Twenty-odd years as a playwright have lined George S. Kaufman's purse well enough for him to take a flyer in the producing game, and the vehicle he has picked to lay his name and dough behind is up for inspection at the Plymouth these days. When we looked in, it was doing a fair job of rolling them in the aisles, although more than a little primping was indicated before Mr. Kaufman ventures to move his baby to Manhattan for the season, or part of it.

"Mr. Big" reminded us of nothing so much as a slightly milder "Hellzapoppin" with a plot tagging along behind. Like the Olsen and Johnson show, it presumably will draw sophisticated snubs from the critics while packing the mobs in by droves. It has political satire, murder mystery, and slapstick in about equal portions, and there's a good chance that you'll be sitting near one of the cast if you're in the orchestra. The plot involves a couple of violent deaths which only add to the fun, and the leading character is Tom Dewey minus mustache. All of it is, therefore, rather confusing and not at all significant drama. From the opening corpse through three acts' worth of looking for the killer, the cliches trip over each other in their eagerness to get across. The wise-cracking reporters, the unconnected telephone, the slow-witted darkie, they're all there, most of them good for a laugh, the rest for a yawn. The second act in particular is pretty slow-moving, though Mr. Kaufman is doubtless concocting new tricks to bolster it up by the time he's ready to bring his proteges to the roaring Forties for an extended visit. There's still a lot of deadwood to be cleared away, but George is the one to do it.

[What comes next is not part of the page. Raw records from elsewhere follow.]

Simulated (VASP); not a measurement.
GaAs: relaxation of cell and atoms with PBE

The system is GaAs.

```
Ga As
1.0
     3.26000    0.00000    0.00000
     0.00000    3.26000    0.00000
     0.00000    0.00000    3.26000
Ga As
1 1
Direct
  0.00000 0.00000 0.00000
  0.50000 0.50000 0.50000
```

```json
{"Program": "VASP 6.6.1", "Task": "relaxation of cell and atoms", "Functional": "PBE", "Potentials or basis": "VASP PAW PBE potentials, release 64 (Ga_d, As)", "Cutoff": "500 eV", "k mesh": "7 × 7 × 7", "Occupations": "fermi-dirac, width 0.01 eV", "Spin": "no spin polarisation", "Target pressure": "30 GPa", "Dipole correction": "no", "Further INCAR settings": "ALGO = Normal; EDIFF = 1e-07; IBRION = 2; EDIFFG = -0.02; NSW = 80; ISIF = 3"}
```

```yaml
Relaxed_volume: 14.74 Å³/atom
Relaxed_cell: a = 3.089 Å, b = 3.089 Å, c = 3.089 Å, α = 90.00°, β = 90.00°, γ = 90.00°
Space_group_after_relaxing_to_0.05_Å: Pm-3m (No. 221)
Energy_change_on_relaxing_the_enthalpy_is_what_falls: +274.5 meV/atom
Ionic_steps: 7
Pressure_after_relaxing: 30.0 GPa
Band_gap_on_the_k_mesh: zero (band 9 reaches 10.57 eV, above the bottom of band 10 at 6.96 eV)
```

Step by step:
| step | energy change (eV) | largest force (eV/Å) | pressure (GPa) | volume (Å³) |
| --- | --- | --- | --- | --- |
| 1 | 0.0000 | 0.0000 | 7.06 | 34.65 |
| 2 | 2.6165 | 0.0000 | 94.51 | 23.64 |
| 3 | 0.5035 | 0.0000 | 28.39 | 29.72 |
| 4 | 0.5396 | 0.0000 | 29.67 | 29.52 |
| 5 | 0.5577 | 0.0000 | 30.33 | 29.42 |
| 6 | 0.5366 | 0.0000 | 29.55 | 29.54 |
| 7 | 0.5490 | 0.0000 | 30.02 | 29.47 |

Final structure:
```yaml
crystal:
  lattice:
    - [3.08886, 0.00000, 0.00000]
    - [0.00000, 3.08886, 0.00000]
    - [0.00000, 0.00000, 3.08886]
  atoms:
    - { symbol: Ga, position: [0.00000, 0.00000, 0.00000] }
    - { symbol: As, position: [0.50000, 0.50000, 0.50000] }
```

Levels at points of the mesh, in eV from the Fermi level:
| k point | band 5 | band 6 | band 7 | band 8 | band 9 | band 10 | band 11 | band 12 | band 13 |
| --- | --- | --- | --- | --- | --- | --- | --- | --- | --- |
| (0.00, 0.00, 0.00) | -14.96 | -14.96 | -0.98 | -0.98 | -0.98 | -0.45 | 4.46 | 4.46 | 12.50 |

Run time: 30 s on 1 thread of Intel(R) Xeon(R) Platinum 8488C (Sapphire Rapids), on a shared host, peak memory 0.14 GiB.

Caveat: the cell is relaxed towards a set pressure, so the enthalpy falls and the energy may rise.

Involved in a more or less histrionic way are, among others, Fay Wray and Betty Furness, a couple of fugitives from the Hollywood quickie lots who don't have too much to do, but look decorative. Hume Cronyn, who has gotten good notices in rather poor plays in the last few years, plays the politically ambitious D.A. and comes out pretty well trying to make a highly exaggerated role bearable through the whole evening. It might also be appropriate to mention in passing that one of the co-authors is the husband of Gloria Stuart.

Most of "Mr. Big" is about as subtle as a panzer division, but the Kaufman touch is enough in evidence to make of it a fairly amusing if unimproving evening before the college grind begins.